Athens High School Principal, Chad Springer, has been become more proactive in dealing with mental health cases
“The sheer amount is still high,” Athens Principal Chad Springer said. “We’ve seen some students overcome and adapt through a variety of working with staff, working with our school counselors or having outside mental health counseling.”

Over the summer Athens High School added a third counselor to its staff which, according to Springer, shortened the response time.

Springer said having a third counselor has helped take the load off of staff and parents because there is someone on hand all the time when a situation arises.

The school also has provided spaces in the school for Hopewell counselors to make access easier for students dealing with mental health crises.

“Having a mental health provider in house that is able to see their clients and also provide assistance to us as needed, especially when we are in crisis mode, has been beneficial,” Springer said.

However, Springer said there is always a need for more counselors.

“For every one student that is receiving the help, there is another that is not,” he said.

In his state of the state address, Gov. Mike DeWine made it an emphasis to focus on mental health by providing more funding to districts and working to expand the counseling workforce.

However, despite the governor’s efforts to help address concerns, there are still challenges surrounding lack of personnel in the area.

“Providing money to schools is great, don’t get me wrong,” Springer said.

He went on to say since there is a lack of personnel in the area to hire, the money will not be of much help.

Schools Promoting Communication

Athens High School administrators have also implemented outreach from peers. This past December, about 80 upper classmen had a conversation with Wyatt Cooper, an alum whose brother died of an overdose.

Cooper was joined by three other college-aged individuals who all took questions from the students surrounding serious topics surrounding mental health.

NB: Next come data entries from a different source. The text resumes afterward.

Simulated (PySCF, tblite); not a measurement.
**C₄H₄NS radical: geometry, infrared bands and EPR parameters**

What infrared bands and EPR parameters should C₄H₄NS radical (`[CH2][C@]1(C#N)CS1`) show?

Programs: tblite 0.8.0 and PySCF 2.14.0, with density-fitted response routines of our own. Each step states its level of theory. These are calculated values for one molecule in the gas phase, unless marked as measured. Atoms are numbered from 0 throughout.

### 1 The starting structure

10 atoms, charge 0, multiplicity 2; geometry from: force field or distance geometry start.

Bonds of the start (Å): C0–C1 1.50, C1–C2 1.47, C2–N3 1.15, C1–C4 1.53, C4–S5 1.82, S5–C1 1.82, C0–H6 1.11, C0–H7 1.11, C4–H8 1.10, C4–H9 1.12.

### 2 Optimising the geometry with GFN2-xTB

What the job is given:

What was supposed to be just an hour “went into two hours because it was just the reality of use, abuse, unhealthy coping, body image and self-esteem, and people related to that extremely well,” Springer said. “The amount of feedback students gave me was unbelievable.”

Not only was the conversation well received by students, but the faculty and staff in attendance as well.

“It’s a really important piece of the puzzle that I feel is really tricky to reach students at a level that they really understand and can relate to,” Heidi Shaw, a nurse at Athens Middle School, who attended the discussion. “So that conversation, I’m so eternally grateful that it happened.”

High schools have worked to create programs that promote communication with students.

The positive responses encouraged Springer to keep that conversation going so his staff can better help address mental health concerns, including unhealthy coping through drug use.

“This problem is not going away and having a better educated staff is going to help,” he said.

Other schools are implementing their own programs to address mental health concerns.

Over at Eastern High School, administrators implemented a student assistance planning program that involves a committee that gathers to talk about students who get referrals from parents and teachers and address their needs.

The SAP program was first started in the elementary school last year and proved to be successful, which led administrators to add it to the high school because of the increase in mental health issues among students.

The committee draws on all the resources it has – such as school counselors and Hopewell counselors – to help the kids.

According to SAP coordinators Gaynelle Layne and Sheryl Roush, the committee has been successful, and they expect it to continue to grow.

Principal Garret Hall wants to create an environment of open and honest communication.

“It’s our job as children advocates. And that’s anybody in the education profession,” Hall said. “I don’t care if you’re a cook, a custodian, whoever, it is your job to always try to maintain a positive environment and build relationships.”

Moving forward, administrators are looking to the state’s updated health standards to help them create programs to fulfill the new requirements.

The standards state that beginning July of this year, school districts have to include health education of evidence-based instruction for students in grades 6-12 on suicide awareness and prevention, violence prevention and social inclusion.

The teachings must last at least one hour or a standard class period and will continue annually once implemented.